By Lee Pepper on May 6, 2014

Not only a bastion of high culture, the National Arts Centre prides itself on exposing Ottawa to the work of up-and-coming musicians of all genres.

The NAC does this through its Scene festivals, which feature the music of a given province or region of Canada, and through its NAC Presents series, now entering its fourth season. The NAC Presents series features all Canadian artists, but aims to strike a balance between established artists, who in previous years have included Rufus Wainwright, Ian Tyson, and Ron Sexsmith, and emerging musicians.
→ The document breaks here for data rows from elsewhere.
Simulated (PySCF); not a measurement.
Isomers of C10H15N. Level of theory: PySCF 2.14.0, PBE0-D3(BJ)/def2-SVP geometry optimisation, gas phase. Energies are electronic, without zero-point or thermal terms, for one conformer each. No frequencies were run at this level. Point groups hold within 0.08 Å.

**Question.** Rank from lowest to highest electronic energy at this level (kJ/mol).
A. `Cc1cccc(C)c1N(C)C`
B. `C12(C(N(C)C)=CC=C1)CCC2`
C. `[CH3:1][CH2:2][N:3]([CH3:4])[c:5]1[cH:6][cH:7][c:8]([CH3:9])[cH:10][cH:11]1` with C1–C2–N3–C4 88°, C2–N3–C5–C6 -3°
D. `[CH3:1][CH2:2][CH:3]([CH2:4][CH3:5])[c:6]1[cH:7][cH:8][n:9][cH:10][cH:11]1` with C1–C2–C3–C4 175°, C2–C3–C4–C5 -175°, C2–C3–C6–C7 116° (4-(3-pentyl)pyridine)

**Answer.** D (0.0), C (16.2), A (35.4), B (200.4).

The 2014-2015 NAC Presents lineup was unveiled today, and features Gordon Lightfoot, Sarah McLaughlan, Timber Timbre, Owen Pallett, Jenn Grant, hip-hop artist and CBC host Buck 65, and Inuit throat singer Tanya Tagaq, among many others. You can see the full lineup here. The NAC Presents series is supported in part by a $500,000 donation that the NAC received in 2012 from the Slaight Family Foundation in support of the NAC’s mandate to help emerging Canadian artists gain exposure.

Singer-songwriter David Myles, who played the NAC Fourth Stage this February, commented:
“The NAC rules. They have totally helped me develop an audience in Ottawa. I’m really grateful. It’s one of those places that allows you to put on your ideal show, thanks to their great staff, the excellent stages and wicked crowds. It’s a great feeling.”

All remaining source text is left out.